Coffey v. Midland Broadcasting Co., 8 F. Supp. 889 (W.D. Mo. 1934)

US District Court for the Western District of Missouri - 8 F. Supp. 889 (W.D. Mo. 1934)
December 7, 1934

8 F. Supp. 889 (1934)

COFFEY
v.
MIDLAND BROADCASTING CO. et al.

No. 9038.

District Court, W. D. Missouri, W. D.

December 7, 1934.

James A. Reed and Robert J. Ingraham, both of Kansas City, Mo., for plaintiff.

Lathrop, Crane, Reynolds, Sawyer & Mersereau, of Kansas City, Mo., for defendant.

OTIS, District Judge.

The Midland Broadcasting Company, a Missouri corporation, whose principal place of business is in Kansas City, Mo., where it owns and operates radio station KMBC, on April 6, 1934, broadcasted through that station certain defamatory words concerning the plaintiff. The substance of the defamation was that the plaintiff was an ex-convict who had served time in the penitentiary. The defamatory words, probably requiring less than three seconds for utterance, were spoken into a receiving instrument in New York City by an employee of Remington Rand, Inc., a Delaware corporation, as a part of a radio program put out by that company through the facilities of the Columbia Broadcasting Company, a New York corporation. These facilities included a telephonic connection with station KMBC. There was a contractual arrangement between the Midland Company, on the one hand, and the Columbia and Remington Companies on the other, whereby, for a consideration, the former company broadcasted for the latter companies the Remington Company's program. By the telephonic connection referred to, the program came to KMBC and through its instruments directly went out upon the air. The instruments of KMBC were in charge of and being operated by the employees of the Midland Company, but they had no knowledge that any defamatory words would be included in the program and no means whatever of interrupting them after they began to be spoken.

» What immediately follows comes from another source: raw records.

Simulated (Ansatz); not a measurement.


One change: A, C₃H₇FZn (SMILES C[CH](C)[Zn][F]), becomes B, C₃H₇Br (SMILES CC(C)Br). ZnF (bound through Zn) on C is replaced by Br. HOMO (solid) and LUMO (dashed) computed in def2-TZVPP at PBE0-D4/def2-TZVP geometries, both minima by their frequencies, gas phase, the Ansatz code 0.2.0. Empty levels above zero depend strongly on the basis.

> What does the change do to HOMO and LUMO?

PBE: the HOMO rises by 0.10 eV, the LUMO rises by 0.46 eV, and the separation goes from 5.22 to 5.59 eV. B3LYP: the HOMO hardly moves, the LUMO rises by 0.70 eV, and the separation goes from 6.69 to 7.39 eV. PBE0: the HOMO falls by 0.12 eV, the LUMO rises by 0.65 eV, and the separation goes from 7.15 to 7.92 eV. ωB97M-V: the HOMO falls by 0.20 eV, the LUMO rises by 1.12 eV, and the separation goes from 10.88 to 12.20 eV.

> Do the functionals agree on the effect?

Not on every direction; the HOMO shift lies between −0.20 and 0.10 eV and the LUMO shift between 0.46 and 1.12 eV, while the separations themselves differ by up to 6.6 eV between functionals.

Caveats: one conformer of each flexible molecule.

The plaintiff, in the state court, brought suit for damages against the three companies. The Columbia and Remington Companies petitioned for removal. The case was removed. Plaintiff has moved for an order remanding. Whether that motion should be sustained or overruled is the matter for decision.

So far as the Midland Company, the resident defendant, is concerned, the real facts are as they are set out in the first paragraph of this memorandum. The plaintiff knew, or by the slightest investigation could have learned, that such were the facts. The principal question presented, then, is whether the pleading of those facts is a statement of any cause of action whatever against the resident defendant. If it is, then I do not doubt that the cause of action so stated is not a separable controversy from the controversies with the nonresident defendants and the motion to remand should be sustained. If it is not, then the only controversies really in the case are with nonresidents and the motion to remand should be overruled.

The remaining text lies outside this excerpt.